This is something that I’ve been battling with for a while and tonight, whilst not able to sleep, I finally found a way to crack it! The answer: use an XmlInputFormat from a related project. Now for the story.
We process lots of XML documents every day and some of them are pretty large: over 8 gigabytes uncompressed. Each. Yikes!
We’d made significant performance gains by switching the old REXML SAX parser to libxml. But we’ve suffered from random segfaults on our production servers (seemingly caused by garbage collecting bad objects). Besides, this still was running at nearly an hour for the largest reports.
Hadoop did seem to offer XML processing: the general advice was to use Hadoops’s StreamXmlRecordReader which can be accessed through using the StreamInputFormat.
This seemed to have weird behaviour with our reports (which often don’t have line-endings): lines would be duplicated and processing would jump to 100%+ complete. All a little fishy.
Hadoop Input Formats and Record Readers
The InputFormat in Hadoop does a couple of things. Most significantly, it provides the Splits that form the chunks that are sent to discrete Mappers.
Splits form the rough boundary of the data to be processed by an individual Mapper. The FileInputFormat (and it’s subclasses) generate splits on overall file size. Of course, it’s unlikely that all individual Records (a Key and Value that are passed to each Map invocation) lie neatly within these splits: records will often cross splits. The RecordReader, therefore, must handle this
… on whom lies the responsibilty to respect record-boundaries and present a record-oriented view of the logical InputSplit to the individual task.
In short, a RecordReader could scan from the start of a split for the start of it’s record. It may then continue to read past the end of it’s split to find the end. The InputSplit only contains details about the offsets from the underlying file: data is still accessed through the streams.
It seemed like the StreamXmlRecordReader was skipping around the underlying InputStream too much; reading records it wasn’t entitled to read. I tried my best at trying to understand the code but it was written a long while ago and is pretty cryptic to my limited brain.

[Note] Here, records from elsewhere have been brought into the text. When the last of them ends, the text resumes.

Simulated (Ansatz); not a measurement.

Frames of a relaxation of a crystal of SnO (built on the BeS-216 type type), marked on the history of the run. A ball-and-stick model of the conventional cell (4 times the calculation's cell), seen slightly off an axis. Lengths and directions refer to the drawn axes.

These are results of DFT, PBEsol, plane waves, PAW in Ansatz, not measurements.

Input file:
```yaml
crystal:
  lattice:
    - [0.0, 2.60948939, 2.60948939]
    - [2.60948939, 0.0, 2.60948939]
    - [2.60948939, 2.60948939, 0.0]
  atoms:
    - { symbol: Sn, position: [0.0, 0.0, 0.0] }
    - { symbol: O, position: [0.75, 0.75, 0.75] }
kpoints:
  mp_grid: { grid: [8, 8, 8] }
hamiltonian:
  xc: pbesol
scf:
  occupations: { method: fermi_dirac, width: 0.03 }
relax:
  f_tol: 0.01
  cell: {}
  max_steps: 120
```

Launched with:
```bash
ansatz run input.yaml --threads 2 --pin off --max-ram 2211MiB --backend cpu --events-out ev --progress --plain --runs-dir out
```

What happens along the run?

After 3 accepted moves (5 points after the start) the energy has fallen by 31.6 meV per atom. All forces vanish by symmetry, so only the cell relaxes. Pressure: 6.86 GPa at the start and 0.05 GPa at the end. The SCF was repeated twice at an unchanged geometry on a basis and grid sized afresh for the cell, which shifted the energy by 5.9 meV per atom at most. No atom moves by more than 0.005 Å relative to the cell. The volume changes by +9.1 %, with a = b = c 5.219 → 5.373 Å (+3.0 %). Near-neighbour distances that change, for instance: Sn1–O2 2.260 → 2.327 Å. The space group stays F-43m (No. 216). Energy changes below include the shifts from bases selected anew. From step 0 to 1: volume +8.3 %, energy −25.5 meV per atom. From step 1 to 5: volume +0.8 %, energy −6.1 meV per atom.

I started trying to rewrite the code from scratch but it became pretty hairy very quickly. Take a look at the implementation of next() in LineRecordReader to see what I mean.
Mahout to the Rescue
After a little searching around on GitHub I found another XmlInputFormat courtesy of the Lucene sub-project: Mahout.
I’m happy to say it appears to work. I’ve just run a quick test on our 30 node cluster (via my VPN) and it processed the 8 gig file in about 10 minutes. Not bad.
For anyone trying to process XML with Hadoop: try Mahout’s XmlInputFormat.